Christopher Andrew, Emeritus Professor of Modern and Contemporary History at the University of Cambridge and former Official Historian of British Security Service MI5, delivered this year’s Stimson Lectures on World Affairs, a series of three lectures that took place over the course of the first week in November at the MacMillan Center. Known for his scholarship on the history of intelligence, he addressed the topic “The Lost History of Global Intelligence—and Why It Matters.” 

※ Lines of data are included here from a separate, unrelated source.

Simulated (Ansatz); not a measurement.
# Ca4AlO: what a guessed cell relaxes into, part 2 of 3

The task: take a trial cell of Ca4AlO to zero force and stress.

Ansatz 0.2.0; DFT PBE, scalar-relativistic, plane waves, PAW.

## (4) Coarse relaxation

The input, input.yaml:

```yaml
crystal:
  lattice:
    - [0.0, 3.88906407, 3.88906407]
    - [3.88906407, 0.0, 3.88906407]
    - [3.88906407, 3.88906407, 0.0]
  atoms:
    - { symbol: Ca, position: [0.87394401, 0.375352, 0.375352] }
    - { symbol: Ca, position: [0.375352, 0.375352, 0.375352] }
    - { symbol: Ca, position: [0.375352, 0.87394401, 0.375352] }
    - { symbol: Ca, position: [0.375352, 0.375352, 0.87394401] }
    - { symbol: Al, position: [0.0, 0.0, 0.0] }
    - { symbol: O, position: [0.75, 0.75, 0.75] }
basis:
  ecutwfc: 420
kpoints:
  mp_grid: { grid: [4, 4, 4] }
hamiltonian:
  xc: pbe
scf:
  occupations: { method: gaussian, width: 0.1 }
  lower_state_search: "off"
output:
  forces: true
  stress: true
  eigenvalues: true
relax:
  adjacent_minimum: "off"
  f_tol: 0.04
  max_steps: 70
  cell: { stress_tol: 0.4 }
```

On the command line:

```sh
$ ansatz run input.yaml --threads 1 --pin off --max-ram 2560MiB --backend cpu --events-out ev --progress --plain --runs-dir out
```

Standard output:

Throughout the three lectures, Andrew stressed a few overarching themes. He noted that although the strategic importance of signal intelligence (SIGINT) is commonly accepted, there is a surprisingly poor understanding of its history. “No WWII or post-WWII profession was as ignorant of its own history as the intelligence community,” he said, attributing this ignorance to the inherently clandestine nature of espionage operations. Because of its ignorance of its history, the intelligence community is unable to learn from past mistakes. Andrew said, “intelligence history is not linear… it sometimes goes backwards.” He also expressed frustration at how modern SIGINT is commonly seen as more advanced than SIGINT in history, using as an example the code-breaking superiority under Queen Elizabeth I compared to that of Franklin D. Roosevelt.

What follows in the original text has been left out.